So you spent the last of your hard-earned cash on the latest Apple offering, and a decent smartwatch purchase is on hold for now?
Enter the Fossil Hybrid HR smartwatch with the biggest win of our times - iPhone compatibility, excellent battery life, functionality, and bam – you’re back in the game! It’s got the looks, iPhone compatibility, plus a good mix of style and substance, so things look positive for it in 2020.
Design & display – Sharp and full-bodied
The Hybrid HR is a sleek, traditional-looking timepiece that skips on Google’s Wear OS and goes with Fossil’s own proprietary OS. One look and you’d probably think it’s a traditional steel timepiece (we received the stainless steel strap for review) – with a chunky bezel, metal body, the three pusher buttons on the right – that is, till you pay attention to the subtle detail. Behind the watch hands lie the widgets for notifications, fitness data, weather, date, etc. that you can customise as per your liking once you start using it.
The 1.28in digital e-ink display is sharp, large enough to read with the watch hands moving out of the way when text is displayed. The analogue look works in its favour to give it a more versatile appeal for everyday wristwear.
The Hybrid HR is limited in full-blown smartwatch features, but it’s got your main bases covered. Smartphone notifications, music playback, customisable watch faces, fitness tracking and the newest addition, a heart rate (HR) monitor. The independent Fossil app lets you break away from the limitations synonymous with Wear OS and the break opens up a new territory for Fossil. The app allows notifications from over 30 apps, but that’s up to you if you’d like your wrist to be buzzing at all times. Screen customisations, fitness record, battery life display and managing your Fossil account is well displayed and problem-free.

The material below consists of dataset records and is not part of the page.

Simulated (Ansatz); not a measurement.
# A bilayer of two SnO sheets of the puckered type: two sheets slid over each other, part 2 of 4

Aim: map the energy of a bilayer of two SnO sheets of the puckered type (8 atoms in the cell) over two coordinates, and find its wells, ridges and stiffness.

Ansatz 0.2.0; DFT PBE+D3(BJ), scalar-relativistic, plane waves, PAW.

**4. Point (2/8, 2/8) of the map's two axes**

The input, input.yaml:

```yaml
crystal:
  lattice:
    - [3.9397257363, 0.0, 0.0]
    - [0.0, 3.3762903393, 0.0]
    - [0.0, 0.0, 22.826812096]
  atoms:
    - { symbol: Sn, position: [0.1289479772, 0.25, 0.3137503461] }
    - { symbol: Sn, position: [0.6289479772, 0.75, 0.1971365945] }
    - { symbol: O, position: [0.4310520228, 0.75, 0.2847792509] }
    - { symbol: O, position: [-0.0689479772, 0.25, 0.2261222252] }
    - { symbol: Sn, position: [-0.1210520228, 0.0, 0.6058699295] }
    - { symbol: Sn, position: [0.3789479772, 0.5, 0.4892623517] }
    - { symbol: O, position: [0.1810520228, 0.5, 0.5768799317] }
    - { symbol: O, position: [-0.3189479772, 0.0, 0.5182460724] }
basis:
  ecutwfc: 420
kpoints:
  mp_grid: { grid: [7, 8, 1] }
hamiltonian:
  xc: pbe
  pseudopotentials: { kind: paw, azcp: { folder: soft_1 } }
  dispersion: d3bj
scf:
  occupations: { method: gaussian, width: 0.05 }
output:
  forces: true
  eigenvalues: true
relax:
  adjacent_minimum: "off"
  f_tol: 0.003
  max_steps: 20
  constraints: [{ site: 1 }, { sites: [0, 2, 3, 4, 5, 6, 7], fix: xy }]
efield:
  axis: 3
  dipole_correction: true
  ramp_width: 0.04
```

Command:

The area where it falls short of being a proper smartwatch is felt when you want to reach out to the watch and are disappointed by the lack of a touchscreen. In its defense, it was always a ‘hybrid’ to start with. All navigation and control functions are performed by the side buttons – the top button opens the 'Wellness Dashboard,' the middle one displays notifications, and the bottom button takes you to media controls. Holding down the middle key brings you back to the watch face, holding it for a few seconds opens up the settings – which is all good when it comes to adding to the watch’s analogue appeal but falls short on everyday functionality since we’re all so used to having things a touch away.
Having fared well in the looks department, it’s time to put its performance to test. The ‘Hybrid’ tag limits the functionality on the very onset, but there are more than a few things that make it a VFM buy and a good option for a daily wear watch. Its ‘always-on’ display keeps your numbers on the screen at all times, which means all necessary info is on your screen. All you have to do is flick your wrist to look. The greyscale display of the dial saves big time on battery – the screen is actually good enough and visible even in bright light, and for when you’re in a dark room, the Hybrid HR lets you tap twice on the screen to activate a pleasant blue light.
Fitness freaks may rejoice at the addition of a built-in altimeter, accelerometer and gyroscope, along with 3ATM water-resistance. Swimming with this on, however, is not recommended. Fitness goal tracking is decent enough and is linked to its companion app. What leaves to be answered is why one would wear a stainless steel watch to workout in the first place.
The battery life is worth a special mention, because we lived over a good week on a full charge (though the makers claim up to two weeks on moderate use), and that’s another department where it sets a shining example of how a smartwatch should be. Instead of having to charge before the day ends, this one goes on for days on a single charge.
A great design coupled with limited functionality, but overall a smooth experience with an iPhone, which, till now, wasn’t the case with Wear OS. Extended battery life and heart rate monitor are pretty decent features. However, the lack of a touchscreen is felt oh-so-often. If you’re looking for a decent looking smartwatch that doesn’t look like a mini smartphone on your wrist, fares decently as a fitness tracker (though not the most reliable), and fits within a decent budget, then this is the watch for you!